August 15, 2024
JAKARTA – President Joko “Jokowi” Widodo is scheduled to deliver before the People’s Consultative Assembly on Friday the annual State of the Nation Address as well as the State Budge Address.
During the latter, an annual speech on government finances that serves as guidance for the following year’s state budget, Jokowi plans to pass on the fiscal baton to his successor Prabowo Subianto, who is slated to be sworn in as president in October, while Gibran Rakabuming Raka, Jokowi’s eldest son, is to become the vice president.
The Jokowi administration is planning the 2025 state budget with the president-elect’s spending programs in mind.

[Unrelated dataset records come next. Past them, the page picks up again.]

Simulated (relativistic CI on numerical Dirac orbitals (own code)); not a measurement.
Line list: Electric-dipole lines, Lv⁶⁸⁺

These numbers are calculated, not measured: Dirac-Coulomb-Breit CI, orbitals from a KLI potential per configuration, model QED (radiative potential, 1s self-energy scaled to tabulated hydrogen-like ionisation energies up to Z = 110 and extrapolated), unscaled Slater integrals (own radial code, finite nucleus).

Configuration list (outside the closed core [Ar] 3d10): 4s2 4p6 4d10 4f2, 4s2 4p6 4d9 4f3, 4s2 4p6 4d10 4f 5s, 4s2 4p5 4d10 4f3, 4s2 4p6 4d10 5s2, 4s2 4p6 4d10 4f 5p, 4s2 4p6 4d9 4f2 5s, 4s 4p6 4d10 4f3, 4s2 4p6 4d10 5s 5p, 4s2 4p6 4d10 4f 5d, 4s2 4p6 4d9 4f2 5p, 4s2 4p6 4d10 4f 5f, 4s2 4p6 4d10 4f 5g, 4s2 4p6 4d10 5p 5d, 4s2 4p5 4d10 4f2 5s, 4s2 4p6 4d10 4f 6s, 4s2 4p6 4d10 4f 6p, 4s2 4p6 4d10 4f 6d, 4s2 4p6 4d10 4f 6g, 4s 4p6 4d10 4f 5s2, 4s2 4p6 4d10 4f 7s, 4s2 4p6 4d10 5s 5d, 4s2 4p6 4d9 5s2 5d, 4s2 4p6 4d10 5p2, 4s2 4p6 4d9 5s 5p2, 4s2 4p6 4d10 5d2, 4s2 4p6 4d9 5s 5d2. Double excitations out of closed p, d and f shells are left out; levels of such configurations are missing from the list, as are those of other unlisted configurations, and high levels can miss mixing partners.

The President said on Aug. 5 that the 2025 draft budget should “accommodate all of” his successor’s programs.
Jokowi has also installed two of Prabowo’s close aides, Thomas Djiwandono and Sudaryono, as deputy ministers in his cabinet, a move signaling his intention for a smooth handover.
According to experts, an outgoing government actively planning a state budget that caters to the programs of an incoming administration has never happened before during Indonesia’s democratic era.
The general precedent has been for an outgoing administration to formulate a loose draft budget that the next government could adjust to accommodate its programs, which is what happened during the final year of Susilo Bambang Yudhoyono’s presidency before Jokowi took the reins.
In any case, nothing prevents a new administration from revising a draft budget to fit the latest economic developments and accommodate its policy priorities.
The state budget is typically passed soon after a new government is formed, and any adjustments are normally made at the beginning of the fiscal year.
The government and the House of Representatives have set agreed ranges for key items in the 2025 draft budget, while the actual figures are published in the Financial Notes, the document that provides the basis for the State Budget Address that Jokowi will deliver on Aug. 17.
These figures are determined by the government and rarely stray from the previously agreed ranges. Once the Financial Notes is presented on Friday, the executive and legislative branches formally kick off the process of drafting the state budget bill, using the Financial Notes as guidance.
BCA chief economist David Sumual told The Jakarta Post on Aug. 8 that there was little chance the figures in the Financial Notes would veer much from the agreed ranges, as they were based on the latest developments.
David said the assumptions informing the current ranges were “logical”, such as GDP growth of between 5.1 and 5.5 percent.
He added that Indonesia could reach the upper end of this growth range next year but cautioned that exceeding this range would lead to “our economy overheating.” This was because the country did not have enough domestic savings to finance GDP growth beyond 5.5 percent, and attaining high growth would require massive foreign investment.
Further, David explained that Indonesia’s fiscal capacity had shrunk because the government was currently in a balancing act of paying high interest on its debt while keeping the deficit within the safe limit.
Asked whether the targets considered for the 2025 budget were attainable, Bank Permata chief economist Josua Pardede said it was “too soon to say”, since the detailed strategy had yet to be revealed.
“Right now, we can only say that those numbers [budget assumptions] are attainable if tax compliance is increased so the tax base can be expanded,” Josua told the Post on Aug. 8.
“With increasing state revenue, state spending can be bumped up without [expanding the deficit]. And when state spending is used for productive activities with a high multiplier effect, then we can see [if] those numbers [are] feasible enough,” he said.
He added that the programs and fiscal policies of the incoming administration would be the highlights of the Financial Notes to be presented on Friday.
Finance Minister Sri Mulyani Indrawati and other cabinet ministers are scheduled to elaborate on the document at a press conference after the presidential address.
Wijayanto Samirin, an economist at Paramadina University, told the Post last Thursday that the agreed ranges for the 2025 budget were “generally realistic”.
He said the state revenue range of 12.3-12.36 percent of GDP was “relatively conservative”, which he surmised was to anticipate the weakening tax income that was projected to play out in 2024.
Meanwhile, Wijayanto perceived as “overly aggressive” the rupiah exchange rate assumption of Rp 15,300 to Rp 15,900 per United States dollar.
This part was delicate, he warned, as a miscalculation in the rupiah rate could translate into a greater deficit. For example, if the rupiah turned out to be weaker than assumed, this would lead to higher costs for fuel imports that would in turn shoot up fuel subsidies, which was a big part of overall spending.
“The poverty level of 7 to 8 percent is also overly optimistic, given that the decline in the poverty rate was very slow in the past few years, and that the depth and intensity of our poverty are relatively high,” he noted.